Sentiment Analysis Using Word2Vec and Deep Learning with Apache Spark on Qubole

Start Free Trial
April 18, 2019 by Updated April 1st, 2024

This post covers the use of Qubole, Zeppelin, PySpark, and H2O PySparkling to develop a sentiment analysis model capable of providing real-time alerts on customer product reviews. In particular, this model allows users to monitor any natural language text (such as social media posts or Amazon reviews) and receive alerts when customers post extremely nice (high sentiment) or extremely negative (low sentiment) comments about their products.

In addition to introducing the frameworks used, we will also discuss the concepts of embedding spaces, sentiment analysis, deep neural networks, grid search, stop words, data visualization, and data preparation.

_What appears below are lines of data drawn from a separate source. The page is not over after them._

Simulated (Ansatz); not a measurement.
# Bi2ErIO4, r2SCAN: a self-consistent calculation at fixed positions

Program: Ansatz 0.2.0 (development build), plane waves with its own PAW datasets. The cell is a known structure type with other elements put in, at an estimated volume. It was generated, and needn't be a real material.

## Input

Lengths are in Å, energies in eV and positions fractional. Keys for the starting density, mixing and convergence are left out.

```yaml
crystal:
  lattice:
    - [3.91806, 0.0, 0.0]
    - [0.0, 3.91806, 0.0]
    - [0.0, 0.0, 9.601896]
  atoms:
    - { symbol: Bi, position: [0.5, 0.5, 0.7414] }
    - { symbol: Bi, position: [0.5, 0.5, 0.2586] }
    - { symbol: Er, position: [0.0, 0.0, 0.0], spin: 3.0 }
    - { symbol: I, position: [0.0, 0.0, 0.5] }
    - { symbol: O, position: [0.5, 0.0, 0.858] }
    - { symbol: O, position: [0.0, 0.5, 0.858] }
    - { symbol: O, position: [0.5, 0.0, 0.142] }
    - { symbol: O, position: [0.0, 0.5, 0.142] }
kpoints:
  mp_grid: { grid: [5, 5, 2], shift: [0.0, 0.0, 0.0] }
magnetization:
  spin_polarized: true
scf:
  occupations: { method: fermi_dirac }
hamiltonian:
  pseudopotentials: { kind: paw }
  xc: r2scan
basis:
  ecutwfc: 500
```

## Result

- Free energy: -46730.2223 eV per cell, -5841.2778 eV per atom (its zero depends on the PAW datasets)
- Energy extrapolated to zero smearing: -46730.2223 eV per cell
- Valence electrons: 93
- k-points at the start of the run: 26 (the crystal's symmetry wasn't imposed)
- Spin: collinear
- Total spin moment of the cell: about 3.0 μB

Setting Up the Environment

Our first task is to set up our environment inside Qubole. We create a notebook in four easy steps:

  1. Click New.
  2. Provide a name.
  3. Select the appropriate language and version number. For this particular example, we choose PySpark (v2.1.1) given its ease of handling large data sets and access to the H2O Pysparkling library (v2.1.23).
  4. Update bootstrap file to allow access to H2O’s Sparkling Water framework.

Once the environment is set up in Qubole, the next step in building a sentiment analysis model is to collect labeled, unstructured text data (known sentiment scores) from the reviews. In our case, we choose to use Amazon’s Product Reviews. Amazon hosts a massive data set of product reviews on their Simple Storage Service (S3) that is free to access and use. The data is available in Parquet format or tab-separated format.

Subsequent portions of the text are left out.